跳转至

Branching(分支(Branching))

Software developers typically use version control systems to coordinate work in a codebase. This enables multiple engineers to contribute to the same code safely.

Within Foundry, we think about data the way software developers think about code: you need a way to allow many people to make changes and interact with the same data without interfering with someone else's work. We took best practices from software development and applied them to writing data pipelines, harnessing a common feature of version control systems called branching.

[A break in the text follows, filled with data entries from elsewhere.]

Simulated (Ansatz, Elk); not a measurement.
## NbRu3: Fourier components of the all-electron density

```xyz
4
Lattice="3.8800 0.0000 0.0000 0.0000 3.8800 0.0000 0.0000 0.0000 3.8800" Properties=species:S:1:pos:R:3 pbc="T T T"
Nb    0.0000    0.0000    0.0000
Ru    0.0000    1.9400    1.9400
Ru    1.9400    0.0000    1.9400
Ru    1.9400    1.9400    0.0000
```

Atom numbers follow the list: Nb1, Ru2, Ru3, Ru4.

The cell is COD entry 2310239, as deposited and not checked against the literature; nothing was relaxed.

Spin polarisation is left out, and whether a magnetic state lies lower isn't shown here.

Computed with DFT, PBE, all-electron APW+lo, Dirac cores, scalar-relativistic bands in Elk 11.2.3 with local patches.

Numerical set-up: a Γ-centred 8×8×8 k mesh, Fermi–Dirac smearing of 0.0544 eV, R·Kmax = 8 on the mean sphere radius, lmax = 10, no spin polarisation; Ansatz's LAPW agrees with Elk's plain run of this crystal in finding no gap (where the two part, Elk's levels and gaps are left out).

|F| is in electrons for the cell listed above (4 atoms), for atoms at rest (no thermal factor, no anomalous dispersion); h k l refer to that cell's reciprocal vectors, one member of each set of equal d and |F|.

At a high level, branching allows you to take a fork in the road and work on data in your own branch. Then, once you’re happy with your changes, you can push your changes out of your branch back to the main road.

Branching workflow

How to use a branching workflow to make changes to data pipeline code in Foundry:

branching example

  1. Create a branch. In Foundry, the master branch refers to the primary data pipeline. When you want to work on your own changes, you create your own branch, which creates an environment for you to experiment and test out ideas without worrying about affecting the master branch.
  2. Create commits. Within your branch, you can make changes to data transformations. Changes, which include additions and removals, are called commits. Your commits are tracked so that there’s a clear history of all the changes you’ve done on your branch.
  3. Create a pull request. Once you’re done working in isolation, you’ll want to push your changes back to the master branch. To start this process, you create a pull request. A pull request signals to your team that you’ve made changes you’d like them to review and validate for the master data pipeline.
  4. Review code. After you create a pull request, your team will have the chance to review your commits. Every organization will have a different process or team for reviewing pull requests.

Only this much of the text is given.